32-bit Linux is Disappearing: What It Means for the Channel
The big news in the Linux world this week is that Ubuntu will drop support for 32-bit processors. Here's what the change means for the channel. (Hint: Hardware now matters less than ever.)
The big news in the Linux world this week is that Ubuntu will drop support for 32-bit processors. Here’s what the change means for the channel. (Hint: Hardware now matters less than ever.)
In late June, Ubuntu developer Dimitri John Ledkov suggested on the Ubuntu mailing list that Ubuntu should no longer support PCs with 32-bit processors. His proposal was to end such support by the time of the Ubuntu 18.04 release, which is planned for April 2018. Other major Linux distributions have already ceased 32-bit support.
Ending support for 32-bit processors would mean that only 64-bit machines could run Ubuntu. In general, any laptop or desktop PC manufactured in the last decade probably has a 64-bit processor (although I can personally attest that the Intel netbook I bought back in late 2009 is 32-bit — but I don’t really use it much anymore, so I’m not complaining).
That means the change is unlikely to affect many people, apart from those using Ubuntu to breathe new life into old computers. And even that group is probably not large, since modern versions of Ubuntu are so resource-intensive that they would not run very well on a ten-year-old PC, whether or not it featured a 64-bit processor. If you want to revive old hardware with Linux, you shouldn’t be using Ubuntu to do it.
Simplifying the Channel
For the channel, however, the news is important as another sign of how the PC market is becoming simpler than ever as hardware looks increasingly identical.
A decade ago, vendors and integrators had to pay close attention to the specifications of different hardware platforms when building software. They couldn’t count on all users having access to the same video cards, the same types of processors or the same amounts of memory.
Today, however, video acceleration is basically a given. So is a generous amount of memory. And as far as processors go, no significant number of PCs have had anything other than an x86 CPU since Apple announced that it was ditching PowerPC chips in favor of Intel’s in 2005.

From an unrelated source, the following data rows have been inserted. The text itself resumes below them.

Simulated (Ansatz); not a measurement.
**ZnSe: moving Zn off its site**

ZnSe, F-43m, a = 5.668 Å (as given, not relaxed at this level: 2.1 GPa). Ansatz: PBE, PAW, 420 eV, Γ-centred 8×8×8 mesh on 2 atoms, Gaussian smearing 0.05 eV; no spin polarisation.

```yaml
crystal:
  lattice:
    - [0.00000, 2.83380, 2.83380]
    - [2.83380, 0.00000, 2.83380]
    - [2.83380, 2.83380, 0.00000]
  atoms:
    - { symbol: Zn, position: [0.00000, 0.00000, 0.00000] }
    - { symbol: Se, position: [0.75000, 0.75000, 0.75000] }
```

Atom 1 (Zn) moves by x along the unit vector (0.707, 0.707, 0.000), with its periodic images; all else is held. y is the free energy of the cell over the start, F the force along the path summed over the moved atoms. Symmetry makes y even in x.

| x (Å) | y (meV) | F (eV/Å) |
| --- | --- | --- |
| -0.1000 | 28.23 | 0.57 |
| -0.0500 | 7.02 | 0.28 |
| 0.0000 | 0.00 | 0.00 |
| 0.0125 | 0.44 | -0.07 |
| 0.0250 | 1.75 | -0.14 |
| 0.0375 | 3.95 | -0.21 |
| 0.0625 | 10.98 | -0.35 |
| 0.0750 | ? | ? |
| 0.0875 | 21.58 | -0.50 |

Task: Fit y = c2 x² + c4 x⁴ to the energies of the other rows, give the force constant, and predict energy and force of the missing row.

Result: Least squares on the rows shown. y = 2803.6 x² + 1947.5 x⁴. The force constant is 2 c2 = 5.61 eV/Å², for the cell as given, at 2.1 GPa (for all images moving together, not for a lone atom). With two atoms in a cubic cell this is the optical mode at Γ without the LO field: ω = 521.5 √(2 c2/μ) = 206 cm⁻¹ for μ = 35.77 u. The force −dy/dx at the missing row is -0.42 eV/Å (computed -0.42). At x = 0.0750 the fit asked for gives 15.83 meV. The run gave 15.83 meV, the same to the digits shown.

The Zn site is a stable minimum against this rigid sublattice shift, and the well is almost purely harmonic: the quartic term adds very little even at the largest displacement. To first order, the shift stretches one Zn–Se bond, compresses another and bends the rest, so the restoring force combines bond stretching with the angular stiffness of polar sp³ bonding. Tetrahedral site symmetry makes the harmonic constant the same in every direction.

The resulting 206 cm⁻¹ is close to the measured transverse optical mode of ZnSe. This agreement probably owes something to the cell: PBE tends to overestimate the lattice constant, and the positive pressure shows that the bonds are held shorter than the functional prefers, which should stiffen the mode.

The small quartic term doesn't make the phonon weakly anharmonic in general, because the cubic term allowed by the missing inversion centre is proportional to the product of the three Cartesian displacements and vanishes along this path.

All of this translates to a simpler market for vendors. They no longer have to worry about which types of hardware platforms they support. They can count on all PCs being basically the same.
The mobile dilemma
The flip side is that as PCs have grown more identical, the mobile device market is increasingly less so. Screen sizes, processing power and memory vary widely among different smartphones and tablets. Increasingly, processors vary, too, as manufacturers attempt to build x86-based mobile devices alongside the ARM-based hardware that has traditionally predominated in this market.
From a channel perspective, it would have been much more interesting for Ubuntu to announce a firm commitment to offering better support for mobile devices. While Ubuntu in general runs on ARM hardware, lots of Ubuntu apps don’t. The story is the same on other major Linux distributions.
You can’t pin that on Ubuntu developers alone, of course. Third-party app developers also need to work to make their software more mobile-friendly.
That amount of work required to make open source (and closed-source) operating systems more compatible with mobile devices would be much greater than that needed to continue support for 32-bit architectures. But it’s a change that would create vast opportunity across the open source channel by providing viable mobile OS options beyond Android and iOS. In general, it would make integration for the mobile market much easier.